SEPANG- We wish to provide clarification with regards to the statement made by Member of Parliament for Petaling Jaya Utara Tony Pua as reported by the Malay Mail on 15 December 2017.

Firstly, we wish to state that klia2 is not a low-cost airport terminal. Together with the government, we had made the strategic decision to build a second permanent terminal for KLIA that will accommodate increased capacity requirements, or in other words, future growth. In building it, we considered and accommodated the needs of all stakeholders including airlines, government authorities and the community.

This was a necessary approach because an airport system is a long-term public infrastructure that must serve the needs of the country's current and future civil aviation industry. This development has no bearing on the Passenger Service Charge (PSC) rates.

In January 2017, the government had made the decision to equalise PSC for the two terminals in KLIA and all other airports in Malaysia. This was done after an extensive study conducted by the Malaysian Aviation Commission (MAVCOM) on aviation charges across industry. MAVCOM has stated its position that the equalisation will facilitate an environment of fairer competition between airlines operating at these two terminals, as well as allow Malaysia to be better aligned to international guidelines, including with the International Civil Aviation Organisation (ICAO) principle of non-discriminatory pricing at airports.

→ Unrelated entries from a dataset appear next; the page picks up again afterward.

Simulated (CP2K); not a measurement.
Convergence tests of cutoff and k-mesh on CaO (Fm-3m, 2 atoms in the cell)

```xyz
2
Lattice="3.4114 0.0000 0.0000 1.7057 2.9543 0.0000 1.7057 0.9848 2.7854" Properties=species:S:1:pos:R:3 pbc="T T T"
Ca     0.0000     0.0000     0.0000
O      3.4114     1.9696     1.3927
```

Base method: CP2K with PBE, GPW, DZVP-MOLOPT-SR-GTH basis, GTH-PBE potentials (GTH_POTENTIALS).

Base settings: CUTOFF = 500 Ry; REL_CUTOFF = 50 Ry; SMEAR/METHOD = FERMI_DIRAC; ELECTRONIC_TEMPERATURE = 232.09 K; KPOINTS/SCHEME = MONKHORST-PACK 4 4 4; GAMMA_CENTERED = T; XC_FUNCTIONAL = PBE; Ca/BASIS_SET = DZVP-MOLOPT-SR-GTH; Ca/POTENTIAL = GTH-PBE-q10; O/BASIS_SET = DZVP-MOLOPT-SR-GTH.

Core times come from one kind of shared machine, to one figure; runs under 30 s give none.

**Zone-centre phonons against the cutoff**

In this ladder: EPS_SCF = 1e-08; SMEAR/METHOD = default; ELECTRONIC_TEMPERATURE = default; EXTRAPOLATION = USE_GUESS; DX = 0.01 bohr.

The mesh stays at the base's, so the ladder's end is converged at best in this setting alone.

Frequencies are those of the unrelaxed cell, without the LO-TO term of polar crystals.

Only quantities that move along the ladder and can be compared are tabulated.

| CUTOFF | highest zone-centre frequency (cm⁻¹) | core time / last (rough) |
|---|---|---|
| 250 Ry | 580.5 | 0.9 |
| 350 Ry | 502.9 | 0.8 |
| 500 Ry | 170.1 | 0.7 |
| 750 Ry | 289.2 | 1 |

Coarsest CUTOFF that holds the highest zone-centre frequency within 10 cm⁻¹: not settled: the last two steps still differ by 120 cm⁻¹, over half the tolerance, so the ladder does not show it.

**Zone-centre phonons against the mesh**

We have provided numerous clarification on klia2’s development cost of RM4 billion whereby the development of klia2 took into consideration all the needs of its stakeholders such as the evolution of the low-cost airline business models which are now catering for transfer passengers and utilising wide body aircraft, as well as the projected growth by airlines in the low-cost travel segment. We have also explained numerous times to YB Tony Pua along with the other members during the PAC sessions that after numerous engagement sessions with key stakeholders, klia2 development had undergone significant scope increase due to changing requirements by the key stakeholders, including the government agencies and AirAsia.

Based on AirAsia’s growth projection, klia2 was built for a capacity of 45 million passengers, an increase of 50% over the original planned capacity of 30 million passengers at the cost of RM2 billion. Looking at current traffic performance at klia2, this decision has been validated as klia2 had registered passenger traffic movements of 27 million passengers in 2016, barely 3 years after it begun operations in May 2014. In addition to the increased capacity requirements, our airline requirements are constantly evolving, driven by the targeted passenger segment requirements. As such, the strategy behind klia2 is for it to be a full-fledged terminal with similar facilities to that at KLIA main terminal, and offers scalable services, depending on current requirements.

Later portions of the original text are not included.